Crime & Courts

Ex-Williamsburg sheriff gets 30 months in prison

Former Williamsburg Sheriff Michael Johnson leaves the federal courthouse in Columbia during a break in Wednesday’s sentencing proceedings.
Former Williamsburg Sheriff Michael Johnson leaves the federal courthouse in Columbia during a break in Wednesday’s sentencing proceedings. JOHN MONK

Federal Judge Terry Wooten sentenced former Williamsburg County sheriff Michael Johnson to 30 months in jail on Wednesday.

The sentence for conspiring in a felony white collar fraud was on the low end of the 30 to 37 months recommended by federal prosecutors. The judge also ordered Johnson to pay $15,875 in restitution and imposed three years of supervised release following the prison time.

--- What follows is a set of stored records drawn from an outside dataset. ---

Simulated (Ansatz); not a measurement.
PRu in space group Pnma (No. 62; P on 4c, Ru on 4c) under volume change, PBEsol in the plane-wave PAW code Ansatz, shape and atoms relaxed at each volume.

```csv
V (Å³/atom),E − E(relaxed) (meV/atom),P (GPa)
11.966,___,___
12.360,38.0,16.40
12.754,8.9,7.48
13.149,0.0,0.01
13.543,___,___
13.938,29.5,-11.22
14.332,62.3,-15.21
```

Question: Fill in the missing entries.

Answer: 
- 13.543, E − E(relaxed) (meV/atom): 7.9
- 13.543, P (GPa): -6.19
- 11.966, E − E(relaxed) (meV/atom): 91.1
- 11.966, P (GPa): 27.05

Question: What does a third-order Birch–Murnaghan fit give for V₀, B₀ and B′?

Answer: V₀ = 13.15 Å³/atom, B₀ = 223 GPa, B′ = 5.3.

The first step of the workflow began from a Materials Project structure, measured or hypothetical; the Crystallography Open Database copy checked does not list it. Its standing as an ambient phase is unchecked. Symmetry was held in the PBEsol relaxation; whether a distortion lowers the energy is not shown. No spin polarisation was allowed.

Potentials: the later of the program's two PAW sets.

Columbia businessman Lester Woods, who prosecutors described as the “mastermind” of the two-man identity theft scheme, got 33 months. In the scheme, Johnson used his sheriff’s post to create hundreds of false police reports of identity theft for Johnson, who then used them in his credit repair business to boost peoples’ ability to get credit to buy cars and houses.

Johnson’s hard prison time might not bode well for former Lexington County Sheriff Jimmy Metts, due to be sentenced by Wooten later this spring.

Several times during Wednesday’s six-hour sentencing hearing, Wooten stressed Johnson committed a serious betrayal of public trust by being an elected law enforcement official and being part of an ongoing illegal scheme.

“Anytime false police reports are prepared and submitted as legitimate, it’s a serious offense,” said Wooten. “It’s very serious for a law enforcement official to do this ... very serious to compromise the law enforcement process.”

Wooten continued, “The heart of the (law enforcement) process is reliability of documents.”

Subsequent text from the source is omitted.